Don't Tell Me I'm "Lucky"
I remember watching an episode of Criminal Minds years ago. There was a girl who had been assaulted. One of the techs made a comment about how the girl was lucky. Her injuries were minor.
One of the main characters retorted back, “Do me a favour. Don’t tell her that she’s lucky.”
And that’s just it. We shouldn’t be pressured into being grateful we’ve survived our abuse. We shouldn’t have to be grateful they let us live, or our injuries were “relatively minor.” We shouldn’t have to be grateful we were left alive. We shouldn’t be told we’re lucky because “at least it was over quickly.” Or any number of circumstances.

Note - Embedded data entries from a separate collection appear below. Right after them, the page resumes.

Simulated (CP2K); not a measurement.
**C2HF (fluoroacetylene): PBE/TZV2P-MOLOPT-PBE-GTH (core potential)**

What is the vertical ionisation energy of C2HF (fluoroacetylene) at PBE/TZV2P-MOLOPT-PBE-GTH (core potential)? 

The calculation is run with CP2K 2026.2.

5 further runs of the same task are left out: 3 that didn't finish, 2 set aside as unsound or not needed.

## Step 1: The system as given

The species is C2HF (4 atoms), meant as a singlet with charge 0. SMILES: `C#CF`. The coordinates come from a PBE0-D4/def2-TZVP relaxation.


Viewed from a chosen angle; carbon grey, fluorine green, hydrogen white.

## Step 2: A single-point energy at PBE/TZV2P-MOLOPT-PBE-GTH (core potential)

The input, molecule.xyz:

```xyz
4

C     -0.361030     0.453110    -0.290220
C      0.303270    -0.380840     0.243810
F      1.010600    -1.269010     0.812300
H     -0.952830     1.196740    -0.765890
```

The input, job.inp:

It’s important to mention that some survivors cope by thinking about how it could be worse, and that’s valid. But it’s up to survivors to drive their own narrative and not someone else forcing it on them. How a survivor chooses to talk about their experience is up to them entirely. It’s possible that it is genuinely helpful for them, but even if it isn’t, it’s still up to them to decide how they want to proceed.
Some survivors invalidate themselves in order to compartmentalize or to appease others. Some are minimizing their experience or even are showing some level of denial when they talk about being “lucky”. But if they aren’t saying something for the “right” reasons, it is still their experience and they get to decide how they want to talk about it, not someone else. It’s also not up to anyone else to decide what is “helpful” for someone.
With that said, there is no “lucky” for some of us. And pushing this on survivors, in some ways, invalidates us. The truth is, it should have never happened to you. To us. It was awful and we didn’t deserve it.
Whether you were raped, abused, or sexually assaulted in any way. Whatever the circumstances, you don’t have to listen when people tell you that you’re lucky. What they should be saying to you is “I’m so sorry you had to go through that. You didn’t deserve it. And you are valid.”
You don’t need to be thankful your trauma wasn’t worse. You don’t need to compare what you went through to someone else.
Was I lucky when I spent hours sobbing on my bathroom floor after he’d assaulted me? After all, he left very little bruising.
Nobody can compare emotional scars, and no one should. Because that’s where it hits most people the most. I believe him being more violent wouldn’t have changed how I felt emotionally. After all, the pain came from the violation. He’d taken my body and made it his.
Trust me when I tell you that the majority of us already beat ourselves up inside. Telling ourselves that it could have been worse. That we don’t have a right to feel the way we feel, because there are people surviving that had it so much worse than we did.
A lot of us already invalidate ourselves, and don’t need someone else minimizing what we went through. I understand that, for the most part, people say this to try and get us to look on the bright side. And I don’t believe that should be pushed on us. It should be up to us when and if we have to see a bright side.
When someone comes to you, please do us all a favour, and don’t tell them that they’re lucky it wasn’t worse.